Committed to Foster the Growth of the Textile Industry

Falling apparel exports hit Punjab, Haryana the most

India’s apparel exports, particularly from Punjab, Haryana and Uttar Pradesh, have seen a steep decline due to high input cost, delay in Goods and Services Tax refund and stiff competition from Bangladesh, Vietnam, Pakistan and China.
The three states have been the worst sufferers in the declining apparel exports, which continues to fall for the seventh month in a row. The country has experienced about 23 per cent decline in apparel exports in April 2018 compared to April last year.
The decline in exports is giving sleepless nights to around 200 exporters in Punjab and Haryana, said Harish Dua, managing director of Ludhiana-based KG Exports. He said the input cost in Punjab, Haryana and Uttar Pradesh was much higher compared to the Tiruppur cluster in Tamil Nadu.
Concerned over the steep fall in exports, apparel exporters met Finance Minister Piyush Goyal and Textiles Minister Smriti Irani recently. “The Finance Minister has assured exporters that the government will expedite the refund of the GST and remission on state levies (RoSL) in a time-bound manner and has directed the bureaucrats to do the needful,” a member of the Apparel Export Promotion Council (AEPC) said. Declining business is a major concern for exporters. “The government should swing into action and must do something to boost the exports, otherwise many units would be forced to close down operations,” said Dua.
Total readymade garment exports in April this year were around $1.34 billion while it was $1.74 billion in the same month last year. In rupee terms, exports in April 2018 were around Rs 8,860 crore, a decline of 21.4 per cent compared to the corresponding period last year.

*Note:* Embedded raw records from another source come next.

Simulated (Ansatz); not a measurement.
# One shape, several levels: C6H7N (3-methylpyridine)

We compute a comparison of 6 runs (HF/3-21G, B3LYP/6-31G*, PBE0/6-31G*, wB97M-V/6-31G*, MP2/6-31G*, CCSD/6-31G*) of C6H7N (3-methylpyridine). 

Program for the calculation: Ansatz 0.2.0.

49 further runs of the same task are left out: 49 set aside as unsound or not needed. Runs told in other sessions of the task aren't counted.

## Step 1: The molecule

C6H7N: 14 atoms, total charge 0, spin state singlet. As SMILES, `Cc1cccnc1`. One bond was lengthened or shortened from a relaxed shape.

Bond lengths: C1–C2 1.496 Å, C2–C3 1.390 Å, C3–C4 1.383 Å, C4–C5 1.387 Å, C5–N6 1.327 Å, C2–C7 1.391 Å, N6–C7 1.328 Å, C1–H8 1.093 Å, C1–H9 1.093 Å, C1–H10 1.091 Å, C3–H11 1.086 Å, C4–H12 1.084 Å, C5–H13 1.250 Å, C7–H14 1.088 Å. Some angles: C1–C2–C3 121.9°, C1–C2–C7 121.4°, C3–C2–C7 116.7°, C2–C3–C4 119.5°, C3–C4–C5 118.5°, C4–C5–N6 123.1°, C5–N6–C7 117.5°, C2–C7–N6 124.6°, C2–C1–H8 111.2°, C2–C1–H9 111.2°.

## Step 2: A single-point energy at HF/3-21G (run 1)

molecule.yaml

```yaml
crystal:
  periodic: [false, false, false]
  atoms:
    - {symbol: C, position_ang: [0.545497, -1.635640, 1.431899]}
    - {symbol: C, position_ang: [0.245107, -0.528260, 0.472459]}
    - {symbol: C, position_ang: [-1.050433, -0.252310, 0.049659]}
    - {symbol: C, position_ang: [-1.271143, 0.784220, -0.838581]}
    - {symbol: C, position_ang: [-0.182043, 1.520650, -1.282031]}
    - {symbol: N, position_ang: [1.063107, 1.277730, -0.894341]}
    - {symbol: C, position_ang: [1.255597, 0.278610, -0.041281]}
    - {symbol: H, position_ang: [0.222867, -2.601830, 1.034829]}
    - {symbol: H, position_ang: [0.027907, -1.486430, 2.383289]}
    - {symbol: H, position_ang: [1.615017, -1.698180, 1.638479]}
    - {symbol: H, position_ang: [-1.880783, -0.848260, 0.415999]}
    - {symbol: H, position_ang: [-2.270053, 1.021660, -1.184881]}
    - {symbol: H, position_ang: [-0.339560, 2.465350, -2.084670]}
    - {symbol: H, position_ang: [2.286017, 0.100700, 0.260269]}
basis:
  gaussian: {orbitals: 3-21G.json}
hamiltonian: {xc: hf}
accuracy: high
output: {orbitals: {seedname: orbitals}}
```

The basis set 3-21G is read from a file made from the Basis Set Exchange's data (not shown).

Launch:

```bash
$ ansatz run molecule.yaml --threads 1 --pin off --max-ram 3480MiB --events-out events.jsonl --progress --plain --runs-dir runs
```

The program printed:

“Previously (2016-17), the industry had witnessed a strong growth, but now exports are in a negative territory since October last year. It is because of the continued backlog in the GST and RoSL, which is affecting the business sentiments,” AEPC chairman HKL Magu said. According to garment sector experts, due to the increasing un-competitiveness of Indian apparel exporters in the international market, many exporters have increased their exposure in the domestic market. “This will not be good in the long run for India, which used to be a dominant player in the international apparel export market,” Dua said.
India’s readymade garments export to the international market in the previous financial year was around $16.71 billion, compared to $17.38 billion in 2016-17.